SpaceX fell 16.4% on Monday — its worst session since the June 12 Nasdaq debut — after announcing a $20B bond offering, its first major debt issuance. The decline is a balance-sheet reaction, not a response to the Reflection AI compute deal; the market is pricing leverage risk on a company that went public ten days ago. With $2.32B in committed monthly Colossus compute revenue now on the books, how quickly that cash flow covers the cost of capital is the operative question for the next phase of the thesis.
CoreWeave fell on the effective date of its Nasdaq-100 inclusion — alongside Nebius, Astera Labs, Rocket Lab, and Teradyne, all of which also declined — as active traders who front-ran the mechanical rebalancing exited at the close. More than $800B in passive AUM now tracks these names.

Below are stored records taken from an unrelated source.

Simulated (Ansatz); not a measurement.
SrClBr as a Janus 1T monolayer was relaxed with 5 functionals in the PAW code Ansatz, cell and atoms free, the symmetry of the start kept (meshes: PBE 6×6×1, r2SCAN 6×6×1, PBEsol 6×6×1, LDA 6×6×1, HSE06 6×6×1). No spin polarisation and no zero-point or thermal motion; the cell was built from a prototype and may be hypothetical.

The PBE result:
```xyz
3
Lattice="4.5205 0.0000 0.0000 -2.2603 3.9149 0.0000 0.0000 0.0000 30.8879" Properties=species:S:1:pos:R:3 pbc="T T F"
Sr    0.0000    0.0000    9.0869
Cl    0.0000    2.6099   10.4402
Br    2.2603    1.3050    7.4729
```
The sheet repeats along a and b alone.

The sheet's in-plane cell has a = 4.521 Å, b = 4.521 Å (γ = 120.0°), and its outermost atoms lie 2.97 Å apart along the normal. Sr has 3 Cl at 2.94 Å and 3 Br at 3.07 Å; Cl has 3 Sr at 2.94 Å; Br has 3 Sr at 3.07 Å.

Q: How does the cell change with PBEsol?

Micron reports fiscal Q3 results after market close. The company guided for approximately $33.5B in revenue at roughly 81% gross margin. HBM4 capacity is fully booked through early 2027; the key language to watch is ASP trajectory, supply allocation across HBM tiers, and any updated guidance on the pace of the memory supercycle.
Nvidia holds its 2026 Annual Meeting of Stockholders virtually at 9am PT. Blackwell Ultra production ramp and Vera architecture timing are the primary items investors are tracking; any updated language on data center demand or the inference product roadmap could move the stock.